Kalley King Yanta, a former KSTP anchor and anti-abortion activist, has joined the Minnesota for Marriage group to anchor videos intended to convince Minnesotans to vote for the anti-gay marriage amendment on the ballot in 2012. The videos — and Kalley — have come under immediate scrutiny.
The American Independent reported on Yanta on Monday and her connections to anti-abortion activists.
Here’s the first video in the series:
Yanta launched her new project with Minnesota for Marriage on the Brad Brandon show on Wednesday.
Yanta said she has been talking with people who ask her about well-adjusted children of same-sex parents. She said that simply does not happen.
“I have to beg to differ with that opinion. There are studies about how children being raised — and how that affects somebody in their psyche and self esteem — being raised by a man and a man and a woman and a woman.”
She added, “It’s not natural.”
She also said that if the amendment doesn’t pass, Christian parents will be arrested.
“If marriage between homosexuals is legalized, what will some of the consequences be?” she asked rhetorically. “Parents who want to opt their kids out of a public school that is teaching about homosexual relationships, those parents are charged with disrcimination and hauled away sometimes in handcuffs. We just can’t allow this to happen.”

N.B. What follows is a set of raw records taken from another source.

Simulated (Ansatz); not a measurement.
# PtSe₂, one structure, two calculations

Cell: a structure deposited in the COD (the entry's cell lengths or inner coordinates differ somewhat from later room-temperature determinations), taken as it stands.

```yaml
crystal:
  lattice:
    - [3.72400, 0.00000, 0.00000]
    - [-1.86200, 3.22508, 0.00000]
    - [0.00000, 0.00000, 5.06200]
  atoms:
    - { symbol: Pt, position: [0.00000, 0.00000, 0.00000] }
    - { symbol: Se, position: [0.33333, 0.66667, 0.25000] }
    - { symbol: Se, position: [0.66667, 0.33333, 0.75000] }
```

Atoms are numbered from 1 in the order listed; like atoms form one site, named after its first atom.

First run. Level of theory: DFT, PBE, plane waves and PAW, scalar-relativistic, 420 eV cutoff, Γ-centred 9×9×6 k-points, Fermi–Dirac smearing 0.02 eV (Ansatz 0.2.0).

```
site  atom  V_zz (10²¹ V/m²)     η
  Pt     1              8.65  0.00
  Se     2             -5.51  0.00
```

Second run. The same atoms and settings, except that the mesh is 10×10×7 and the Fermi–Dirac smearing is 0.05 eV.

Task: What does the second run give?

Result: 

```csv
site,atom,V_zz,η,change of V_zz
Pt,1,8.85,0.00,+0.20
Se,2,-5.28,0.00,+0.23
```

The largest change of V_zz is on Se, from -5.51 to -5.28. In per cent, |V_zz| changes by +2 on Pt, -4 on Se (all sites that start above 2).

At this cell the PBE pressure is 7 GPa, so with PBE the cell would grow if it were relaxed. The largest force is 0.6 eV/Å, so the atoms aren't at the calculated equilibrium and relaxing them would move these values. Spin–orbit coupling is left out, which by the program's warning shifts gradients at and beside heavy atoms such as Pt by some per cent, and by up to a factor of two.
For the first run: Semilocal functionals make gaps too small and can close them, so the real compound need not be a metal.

Minnesotans United for All Families, a coalition of more than 100 groups, analyzed the images in the first video released and determined that not a single person in the video was actually from Minnesota.
“While this video is full of stock images, it is strangely lacking in real Minnesotans,” the group said on its Facebook page. “Perhaps they couldn’t find any real Minnesotans willing to support their divisive agenda?”
One image appears to have been taken by a French photographer of a French family and another is being used on the website of an India-based health care center.
Most of the images were purchased through low-budget stock-photo websites.
And it’s not the first time a group affiliated with the National Organization for Marriage (NOM is one of three groups that make up Minnesota for Marriage) used stock photos to misrepresent support for their cause. In 2011, the group’s Rhode Island affiliate used images from a rally featuring Barack Obama and passed them off as their own rallies.